The white guys are always the bad guys, duh!

So, last week at work we received the movie 10,000 B.C. a few days before it was supposed to come out (If you don't want the movie spoiled for you, just go ahead and stop reading now.). As projectionists, we have the privilege of pre-screening movies -- the reasoning behind it is that by pre-screening, we can catch any problems with the prints. We even get paid for it. Studios are happy, we're happy.

Everyone was excited about watching this movie. The trailers looked awesome -- action-packed and tense.

Yeah, the movie was horrible. And I mean, horrible on the scale of possibly-the-worst-movie-I-have-ever-seen. Did anyone see Colin Farrell's Alexander? Remember how bad that was? 10,000 B.C. is just as bad. The plot was horrible, and there was shockingly little action in the movie. The "cavemen" all spoke perfect English, wore dreadlocks, and basically smeared some kind unidentifiable shit all over their faces. It never really says where exactly this is all taking place, but due to the deserts, a river through a desert, and building of pyramids, my best guess would be Egypt.

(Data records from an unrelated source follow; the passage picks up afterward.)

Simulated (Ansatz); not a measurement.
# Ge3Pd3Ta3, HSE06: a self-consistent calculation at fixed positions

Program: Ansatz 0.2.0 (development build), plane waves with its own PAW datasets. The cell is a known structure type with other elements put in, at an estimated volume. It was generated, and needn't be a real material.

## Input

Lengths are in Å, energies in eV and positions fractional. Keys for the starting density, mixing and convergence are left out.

The plot goes like this: there is a tribe of cavemen who live in this frozen wasteland. A little girl with blue eyes shows up out of nowhere, and as everyone in prehistoric times apparently looked exactly the same, it weirds them all out. A prophecy is made that "four-legged demons" will attack their tribe during the "last hunt". The girl, named Evolet, will be given to the warrior who will bring down a woolly mammoth during this last hunt. And of course, this warrior will lead their people after being attacked. This warrior ends up being D'Leh, a boy who is disgraced by the other boys in the tribe because his daddy abandoned them. D'Leh brings down the woolly mammoth, and thus wins Evolet -- who he then gives up because he "doesn't deserve her". Soon afterwards, the four-legged demons show up, killing some but kidnapping most of the members of the tribe. The few men that are left, including D'Leh, set out to regain their captured tribe members and most importantly, Evolet.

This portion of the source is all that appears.